Skip to main content
Labor and Economic Opportunity

Morris Hood, Jr. Educator Development (MHED) Program


As part of the King-Chávez-Parks (KCP) Initiative, the Morris Hood, Jr. Educator Development (MHED) Program is intended to increase the number of academically or economically disadvantaged students who enroll in and complete K-12 teacher education programs at the baccalaureate level. 

The MHED Program is designed to serve as a catalyst for institutional change to ensure an enduring, measurable increase in the enrollment, completion, certification and placement rate of individuals who would otherwise not adequately be represented as teaching professionals in Michigan’s K-12 classrooms.

The strategies that are used to effectively impact student retention and encourage students to persevere to baccalaureate completion vary greatly from institution to institution.  Many Michigan institutions have developed programs of “best practice” that are very effective in reaching underrepresented students and implementing systemic institutional change.  A few of the lessons that have been learned over the years include: 

  • the importance of a commitment to the program at the president’s level increases the likelihood that institutional barriers can be overcome,
  • programs that address change in institutional systems have longer-lasting impact, and
  • programs that recognize the role that faculty play improving students’ persistence to baccalaureate completion.

The Department of Labor and Economic Opportunity-Workforce Development (LEO-WD) provides oversight to the MHED Program and technical assistance to the institutions.  MHED Program Coordinators and their colleagues at the college/university level are invited, and encouraged, to attend KCP Initiative-sponsored activities such as the annual “Equity in the Classroom Conference.”  Also, the KCP Initiative annually hosts a statewide meeting for MHED Program Coordinators to (1) provide updated information and clarification concerning program reporting and/or management responsibilities, (2) exchange information on successful program practice(s), (3) keep abreast of educational reform, and (4) provide useful suggestions to improve program outcomes.

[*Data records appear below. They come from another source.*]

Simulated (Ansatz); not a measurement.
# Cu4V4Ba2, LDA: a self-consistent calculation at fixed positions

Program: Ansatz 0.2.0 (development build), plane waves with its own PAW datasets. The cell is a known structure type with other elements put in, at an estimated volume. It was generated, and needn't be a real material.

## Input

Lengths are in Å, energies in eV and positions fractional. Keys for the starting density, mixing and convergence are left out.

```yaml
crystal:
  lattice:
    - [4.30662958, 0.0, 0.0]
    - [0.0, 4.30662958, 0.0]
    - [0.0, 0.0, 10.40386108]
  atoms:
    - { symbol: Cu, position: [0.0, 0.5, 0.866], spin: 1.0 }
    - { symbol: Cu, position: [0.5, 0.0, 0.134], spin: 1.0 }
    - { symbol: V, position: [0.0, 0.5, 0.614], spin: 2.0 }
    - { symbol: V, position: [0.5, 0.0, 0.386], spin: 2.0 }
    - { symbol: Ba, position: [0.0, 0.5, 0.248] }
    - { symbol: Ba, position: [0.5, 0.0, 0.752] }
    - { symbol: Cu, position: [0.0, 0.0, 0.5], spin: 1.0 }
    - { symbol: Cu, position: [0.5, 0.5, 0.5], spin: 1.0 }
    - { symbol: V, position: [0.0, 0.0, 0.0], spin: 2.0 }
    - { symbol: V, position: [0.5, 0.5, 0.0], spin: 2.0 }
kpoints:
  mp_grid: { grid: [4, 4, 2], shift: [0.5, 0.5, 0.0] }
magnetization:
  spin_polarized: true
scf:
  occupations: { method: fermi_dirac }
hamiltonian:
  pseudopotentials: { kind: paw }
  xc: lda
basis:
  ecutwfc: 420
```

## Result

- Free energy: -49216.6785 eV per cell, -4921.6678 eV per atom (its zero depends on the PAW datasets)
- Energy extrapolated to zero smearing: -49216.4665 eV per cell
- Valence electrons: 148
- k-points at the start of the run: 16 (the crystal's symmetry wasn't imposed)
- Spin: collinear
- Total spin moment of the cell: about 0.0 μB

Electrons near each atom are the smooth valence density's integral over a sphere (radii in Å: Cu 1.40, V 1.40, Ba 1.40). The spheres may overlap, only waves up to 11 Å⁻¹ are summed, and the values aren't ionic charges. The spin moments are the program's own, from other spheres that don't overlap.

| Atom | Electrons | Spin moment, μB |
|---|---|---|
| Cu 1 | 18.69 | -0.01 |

The MHED Program receives funding through a competitive grant process.  LEO-WD issued the most recent Request for Proposals (RFP) for the 2017-2023 grant cycle.  Organizations approved for funding sign Grant Agreements with LEO-WD to facilitate their receipt of State KCP Section 506 Higher Education Appropriations funds. Distribution of these funds, which may be available for a maximum of six years, is based on:

  • satisfactory Grantee performance,
  • meeting annual programmatic objectives reporting,
  • annual fiscal close-out in good standing, and
  • the availability of State funds.